I have 2 dataframes with same column names, I want to get the column name that has different value.
df1(old file)
SYMBOL PPUP R_5UP R1UP R2UP R2_5UP R3UP R3_5UP R4UP
NMRUSDT True True True True True NaN NaN NaN
SPELLUSDT True True NaN NaN NaN NaN NaN NaN
YFIIUSDT True True True NaN NaN NaN NaN NaN
df2 (new file)
SYMBOL PPUP R_5UP R1UP R2UP R2_5UP R3UP R3_5UP R4UP
NMRUSDT True True True True True NaN NaN NaN
SPELLUSDT True NaN NaN NaN NaN NaN NaN NaN
YFIIUSDT True True True True NaN NaN NaN NaN
DF expected result:
SYMBOL oldfilelasttruecolumn newfilelasttruecolumn stepgain
SPELLUSDT R_5UP PPUP -1
YFIIUSDT R1UP R2UP 1
I only managed to remove all the rows that has the exacts same values using
duplicates = pd.concat([df1,df2]).drop_duplicates(keep=False).to_string(index=False, header=False)

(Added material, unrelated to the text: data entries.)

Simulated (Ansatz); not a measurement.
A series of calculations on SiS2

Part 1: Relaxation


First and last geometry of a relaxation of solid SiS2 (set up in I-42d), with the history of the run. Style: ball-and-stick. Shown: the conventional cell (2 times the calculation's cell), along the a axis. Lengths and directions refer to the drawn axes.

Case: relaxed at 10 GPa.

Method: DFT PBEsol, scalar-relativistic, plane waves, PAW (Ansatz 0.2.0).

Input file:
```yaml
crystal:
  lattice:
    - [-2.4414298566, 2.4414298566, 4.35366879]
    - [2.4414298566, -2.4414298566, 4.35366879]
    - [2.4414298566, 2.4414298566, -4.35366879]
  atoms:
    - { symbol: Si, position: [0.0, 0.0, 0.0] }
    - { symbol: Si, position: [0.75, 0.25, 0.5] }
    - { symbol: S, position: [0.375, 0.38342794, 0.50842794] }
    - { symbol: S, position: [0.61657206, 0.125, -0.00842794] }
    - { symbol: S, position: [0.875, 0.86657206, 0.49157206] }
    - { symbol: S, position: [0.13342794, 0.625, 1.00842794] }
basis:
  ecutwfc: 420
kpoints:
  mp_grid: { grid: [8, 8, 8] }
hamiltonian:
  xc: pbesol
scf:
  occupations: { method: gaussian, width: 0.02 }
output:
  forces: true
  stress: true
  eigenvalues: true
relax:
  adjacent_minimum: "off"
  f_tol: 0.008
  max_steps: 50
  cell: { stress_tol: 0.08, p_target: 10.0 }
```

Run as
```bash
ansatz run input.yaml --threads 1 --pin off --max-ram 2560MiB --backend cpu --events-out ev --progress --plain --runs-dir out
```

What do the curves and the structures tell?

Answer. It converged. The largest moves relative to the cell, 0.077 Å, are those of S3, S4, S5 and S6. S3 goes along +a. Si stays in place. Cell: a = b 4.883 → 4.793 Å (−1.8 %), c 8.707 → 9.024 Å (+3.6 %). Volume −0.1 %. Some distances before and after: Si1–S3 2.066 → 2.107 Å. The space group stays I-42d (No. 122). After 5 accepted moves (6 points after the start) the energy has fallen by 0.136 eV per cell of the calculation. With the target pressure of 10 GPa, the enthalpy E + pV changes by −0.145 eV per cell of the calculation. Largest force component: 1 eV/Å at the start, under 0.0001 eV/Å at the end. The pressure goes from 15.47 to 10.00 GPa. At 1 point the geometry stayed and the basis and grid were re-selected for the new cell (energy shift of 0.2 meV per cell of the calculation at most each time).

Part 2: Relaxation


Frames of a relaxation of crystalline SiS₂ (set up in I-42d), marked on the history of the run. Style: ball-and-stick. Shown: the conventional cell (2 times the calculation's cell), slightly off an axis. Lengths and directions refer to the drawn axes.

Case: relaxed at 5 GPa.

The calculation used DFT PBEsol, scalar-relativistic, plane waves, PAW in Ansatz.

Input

but now I'm stucked. This seems a little bit hard to do.
CodePudding user response:
You can use:
idx1 = df1.set_index('SYMBOL').stack().groupby(level='SYMBOL').sum()
idx2 = df2.set_index('SYMBOL').stack().groupby(level='SYMBOL').sum()
out = (pd.DataFrame({'old': df1.columns.to_numpy()[list(idx1)],
'new': df2.columns.to_numpy()[list(idx2)],
'stepgain': idx2-idx1
})
.reset_index().loc[lambda d: d['stepgain'].ne(0)]
)
output:
SYMBOL old new stepgain
1 SPELLUSDT R_5UP PPUP -1
2 YFIIUSDT R1UP R2UP 1